And aside from that, if you *think* you need real for precision, the
truth is, you probably have bigger problems.
Double already has massive precision. I find it's extremely rare to
have precision problems even with float under most normal usage
circumstances, assuming you are conscious of the relative magnitudes
of your terms.
That's a common perception of people who do not use the floating point unit for
numerical work, and whose main concern is speed instead of accuracy.
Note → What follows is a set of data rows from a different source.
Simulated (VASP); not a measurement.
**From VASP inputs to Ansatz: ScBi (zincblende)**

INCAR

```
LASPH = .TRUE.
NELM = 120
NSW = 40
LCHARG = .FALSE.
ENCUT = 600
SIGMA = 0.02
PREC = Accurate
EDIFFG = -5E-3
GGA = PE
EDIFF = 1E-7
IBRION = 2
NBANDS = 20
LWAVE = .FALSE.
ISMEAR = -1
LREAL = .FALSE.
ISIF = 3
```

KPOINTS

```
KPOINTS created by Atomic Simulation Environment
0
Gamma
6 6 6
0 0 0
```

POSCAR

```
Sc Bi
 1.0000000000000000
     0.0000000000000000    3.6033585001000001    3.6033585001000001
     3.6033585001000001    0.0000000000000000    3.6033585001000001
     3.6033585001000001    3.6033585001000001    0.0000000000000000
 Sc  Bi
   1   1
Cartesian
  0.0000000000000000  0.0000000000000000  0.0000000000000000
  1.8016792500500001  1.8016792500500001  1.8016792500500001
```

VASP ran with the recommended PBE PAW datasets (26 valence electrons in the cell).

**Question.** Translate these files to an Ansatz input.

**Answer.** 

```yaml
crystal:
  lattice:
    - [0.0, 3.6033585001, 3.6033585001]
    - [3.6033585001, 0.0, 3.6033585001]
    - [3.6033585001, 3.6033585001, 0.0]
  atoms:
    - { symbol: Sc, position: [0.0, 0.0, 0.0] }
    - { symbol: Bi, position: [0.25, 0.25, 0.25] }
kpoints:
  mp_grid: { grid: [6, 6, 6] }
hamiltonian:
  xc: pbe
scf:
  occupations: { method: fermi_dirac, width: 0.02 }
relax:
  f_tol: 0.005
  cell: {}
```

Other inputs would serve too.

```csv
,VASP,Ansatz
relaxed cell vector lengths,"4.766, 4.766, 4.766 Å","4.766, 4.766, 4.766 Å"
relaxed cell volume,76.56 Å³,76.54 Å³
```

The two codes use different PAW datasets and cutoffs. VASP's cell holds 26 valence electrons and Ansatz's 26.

I've done numerical floating point work. Two common cases where such precision
matters:

1. numerical integration
2. inverting matrices

It's amazing how quickly precision gets overwhelmed and you get garbage answers.
For example, when inverting a matrix with doubles, the results are garbage for
larger than 14*14 matrices or so. There are techniques for dealing with this,
but they are complex and difficult to implement.

Increasing the precision is the most straightforward way to deal with it.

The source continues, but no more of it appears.